One of the characteristics of these network types is the ability of
dynamic provisioning and traffic engineering such that resource
guarantee can be provided to their clients.
One of the main drivers for Software Defined Networking (SDN) is a
physical separation of the network control plane from the data
plane. This separation of the control plane from the data plane has
been already achieved with the development of MPLS/GMPLS [GMPLS] and
PCE [PCE] for TE-based transport networks. In fact, in transport
networks such separation of data and control plane was dictated at
the onset due to the very different natures of the data plane
(circuit switched TDM or WDM) and a packet switched control plane.
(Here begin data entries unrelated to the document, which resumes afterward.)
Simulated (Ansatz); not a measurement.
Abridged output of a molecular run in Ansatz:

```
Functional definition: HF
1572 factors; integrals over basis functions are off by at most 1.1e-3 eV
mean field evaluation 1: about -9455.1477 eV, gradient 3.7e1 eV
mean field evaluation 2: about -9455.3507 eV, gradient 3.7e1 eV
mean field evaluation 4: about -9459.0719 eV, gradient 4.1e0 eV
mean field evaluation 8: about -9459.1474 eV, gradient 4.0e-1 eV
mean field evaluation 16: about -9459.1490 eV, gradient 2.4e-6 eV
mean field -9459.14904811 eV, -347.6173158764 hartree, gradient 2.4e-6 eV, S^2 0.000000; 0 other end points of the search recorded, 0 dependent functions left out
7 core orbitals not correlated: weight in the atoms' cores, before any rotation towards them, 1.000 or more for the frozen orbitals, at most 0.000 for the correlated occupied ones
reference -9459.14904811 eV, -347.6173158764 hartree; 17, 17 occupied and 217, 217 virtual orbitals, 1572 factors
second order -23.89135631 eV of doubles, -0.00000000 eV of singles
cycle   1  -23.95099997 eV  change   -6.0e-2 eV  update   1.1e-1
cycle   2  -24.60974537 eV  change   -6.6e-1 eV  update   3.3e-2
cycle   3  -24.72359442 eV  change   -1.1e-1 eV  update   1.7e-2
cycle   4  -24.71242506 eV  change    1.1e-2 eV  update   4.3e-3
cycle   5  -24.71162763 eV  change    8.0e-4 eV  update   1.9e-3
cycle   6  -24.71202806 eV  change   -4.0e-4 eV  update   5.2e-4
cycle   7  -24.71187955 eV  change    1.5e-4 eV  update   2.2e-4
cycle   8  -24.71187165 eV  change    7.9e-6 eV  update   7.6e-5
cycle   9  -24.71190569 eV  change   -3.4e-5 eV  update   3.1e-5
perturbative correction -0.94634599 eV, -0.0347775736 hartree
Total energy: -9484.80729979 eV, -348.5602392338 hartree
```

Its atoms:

The physical separation of the control plane and the data plane is a
major step towards allowing operators to gain the full control for
optimized network design and operation. Moreover, another advantage
of SDN is its logically centralized control regime that allows a
global view of the underlying network under its control. Centralized
control in SDN helps improve network resources utilization from a
distributed network control. For TE-based transport network control,
PCE is essentially equivalent to a logically centralized control for
path computation function.
As transport networks evolve, the need to provide network
abstraction has emerged as a key requirement for operators; this
implies in effect the virtualization of network resources so that
the network is "sliced" for different uses, applications, services,
and customers each being given a different partial view of the total
topology and each considering that it is operating with or on a
single, stand-alone and consistent network.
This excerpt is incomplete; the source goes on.